An external cavity includes reflecting means which defines one external cavity boundary. First means are provided for effectively isolating at least one selected lasing lobe component in the slow axis plane and for forming with the selected lasing lobe component an image of the emission aperture at the reflecting means. The reflecting means returns the selected lasing lobe component to the first means for reimaging of the emission aperture image into the laser means by the first means. Fig. 45 depicts external cavity laser apparatus comprising a multimode micro laser 482 having an emission aperture 484. An external mirror 486 has a reflecting surface which constitutes one external cavity boundary.

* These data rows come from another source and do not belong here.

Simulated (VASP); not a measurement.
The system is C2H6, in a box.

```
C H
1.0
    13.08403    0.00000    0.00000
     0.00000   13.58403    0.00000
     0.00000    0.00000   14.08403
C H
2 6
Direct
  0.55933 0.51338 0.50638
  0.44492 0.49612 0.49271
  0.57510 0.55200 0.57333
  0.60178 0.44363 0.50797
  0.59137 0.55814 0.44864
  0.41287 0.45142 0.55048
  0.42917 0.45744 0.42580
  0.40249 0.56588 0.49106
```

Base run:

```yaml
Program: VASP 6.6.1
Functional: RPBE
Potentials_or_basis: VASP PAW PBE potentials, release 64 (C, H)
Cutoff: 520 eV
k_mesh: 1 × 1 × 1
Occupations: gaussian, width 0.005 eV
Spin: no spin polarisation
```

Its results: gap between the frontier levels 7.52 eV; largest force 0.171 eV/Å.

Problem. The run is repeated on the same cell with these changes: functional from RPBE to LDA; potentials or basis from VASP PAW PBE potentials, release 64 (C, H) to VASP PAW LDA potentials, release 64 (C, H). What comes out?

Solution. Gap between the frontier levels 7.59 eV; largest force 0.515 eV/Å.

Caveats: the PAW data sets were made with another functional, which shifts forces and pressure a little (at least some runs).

An imaging mirror 488 is truncated to define a knife-edge 490 serving as a spatial filter for effectively isolating at least one selected lasing

lobe component in the slow axis plane. The imaging mirror 488 forms an image of the emission aperture 484 upon the external mirror 486. The external mirror, here shown as having a planar geometry, returns the selected lasing lobe component to the imaging mirror 488 for reimaging of the emission aperture image into the laser 482 by the imaging mirror 488. In the Fig. 45 embodiment, no optical elements are provided between the emission aperture 484 of the laser 482 and the spatial filter 490. Transverse modes are spatially filtered by the knife edge 490 on the imaging mirror 488. Reiterating, the knife edge 490 is located in a spatial frequency plane which is created without the need for imaging lenses as depicted in each of the afore-described embodiments. The imaging mirror 488 is thus placed in the far-field regime of the laser 482. For a laser 482 having an emission aperture 484 with a long dimension of 100 microns, the imaging mirror 488 is placed at least 1.2 centimeters away from the laser 482.

In order to minimize spherical aberration, the imaging mirror may be spherical in configuration and may be located two focal lengths away from each of the laser 482 and the external mirror 486 (that is, at the center of curvature of the mirror 486) Selection of a desired transverse mode or modes is accomplished by appropriate positioning of the knife-edge 490 of the imaging mirror 488. The positioning and roughness of the knife edge 490 is not as critical as in the above described geometries because lobe widths are greater than the transverse dimension of the array (typically more than 100 microns). In the Fig. 45 embodiment, the selected lasing lobe is shown schematically by the elongated light pattern 492 formed on the imaging mirror. A representation of the output lasing lobe component is depicted by the elongated figure 494.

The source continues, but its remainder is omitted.